“And though all the winds of doctrine were let loose to play on the earth, so Truth be in the field, we do injuriously by licensing and prohibiting misdoubt her strength. Let her and Falsehood grapple; who ever knew Truth put to the worse in a free and open encounter?”
– John Milton, Areopagitica, 1644
The elections in Iran have yielded fierce protests worldwide over the validity of the outcome, electing President Mahmoud Ahmadinejad over popular rival Mir Hussein Moussavi. While the results certainly look fishy, I’m not qualified to assess them. However, protests in Iran and worldwide continue to put pressure on Ahmadinejad’s regime.
While Iranian citizens are protesting and fighting in the streets, they are also communicating with the world on popular social networks like Twitter and Facebook. The New York Times reports that one virtue of Twitter is that it’s harder to block than other networks because members can access it from mobile devices, cell phones and computers.
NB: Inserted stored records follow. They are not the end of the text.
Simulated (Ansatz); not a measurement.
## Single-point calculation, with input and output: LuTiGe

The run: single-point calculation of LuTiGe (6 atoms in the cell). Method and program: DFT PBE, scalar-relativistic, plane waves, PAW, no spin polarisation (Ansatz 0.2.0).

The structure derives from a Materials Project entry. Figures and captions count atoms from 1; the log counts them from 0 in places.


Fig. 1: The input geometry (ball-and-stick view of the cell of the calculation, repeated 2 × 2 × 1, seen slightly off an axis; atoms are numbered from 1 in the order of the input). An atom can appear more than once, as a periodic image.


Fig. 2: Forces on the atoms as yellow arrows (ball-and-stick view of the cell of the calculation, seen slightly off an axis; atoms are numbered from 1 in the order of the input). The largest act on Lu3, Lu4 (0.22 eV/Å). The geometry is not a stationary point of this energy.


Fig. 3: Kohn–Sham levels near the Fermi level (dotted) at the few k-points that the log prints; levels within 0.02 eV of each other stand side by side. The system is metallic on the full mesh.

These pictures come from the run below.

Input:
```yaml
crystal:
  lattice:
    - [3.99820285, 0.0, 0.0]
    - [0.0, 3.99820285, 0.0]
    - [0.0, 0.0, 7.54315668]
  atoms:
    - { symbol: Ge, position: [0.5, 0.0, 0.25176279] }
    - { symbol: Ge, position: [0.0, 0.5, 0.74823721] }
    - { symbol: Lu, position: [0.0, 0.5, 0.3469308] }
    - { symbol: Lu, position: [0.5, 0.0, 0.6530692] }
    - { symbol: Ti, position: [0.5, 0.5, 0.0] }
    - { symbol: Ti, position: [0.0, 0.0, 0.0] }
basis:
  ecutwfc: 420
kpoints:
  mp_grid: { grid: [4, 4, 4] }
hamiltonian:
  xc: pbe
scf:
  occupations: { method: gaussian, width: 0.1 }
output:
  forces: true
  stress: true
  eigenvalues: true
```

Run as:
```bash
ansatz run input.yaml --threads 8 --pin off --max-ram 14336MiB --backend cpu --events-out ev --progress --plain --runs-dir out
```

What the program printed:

Outside of Iran, people are aiding the protest, too. They’re:
• setting up proxy servers and making them available in Iran, helping citizens escape government censorship of the web;
• launching distributed denial-of-service attacks against the Iranian government’s web infrastructure;
• instructing people outside of Iran on how to help, not hurt, the opposition. See this list of instructions from Boing Boing.
• talking, blogging and tweeting the news, putting pressure on mainstream news outlets to continue or increase coverage. Tweeters are turning their avatars green in a show of support of the resistance.
Reporters have been banned from sharing news from Iran with the outside world. If you would like to read news from participants and citizen journalists, try these resources, as suggested by PC World and others:
The Daily Dish, Andrew Sullivan’s blog, contains videos and commentary
On Twitter: Twazzup has created a mashup of relevant Twitter resources; check it out. Or search for the hashtags #iranelection or #gr88
Conversation is a powerful tool to fight fascism. And social networks give conversations about Iran a media-rich megaphone. The whole world’s watching – and talking.
[…] Two years ago in Iran, and now in Egypt, digital communications have helped level oppression and censorship. You would think that blocking the Internet in an entire nation would silence people, but, like water seeking its own level, small leaks have turned into rivulets and have flowed back to the world at large. And we are watching – and listening. […]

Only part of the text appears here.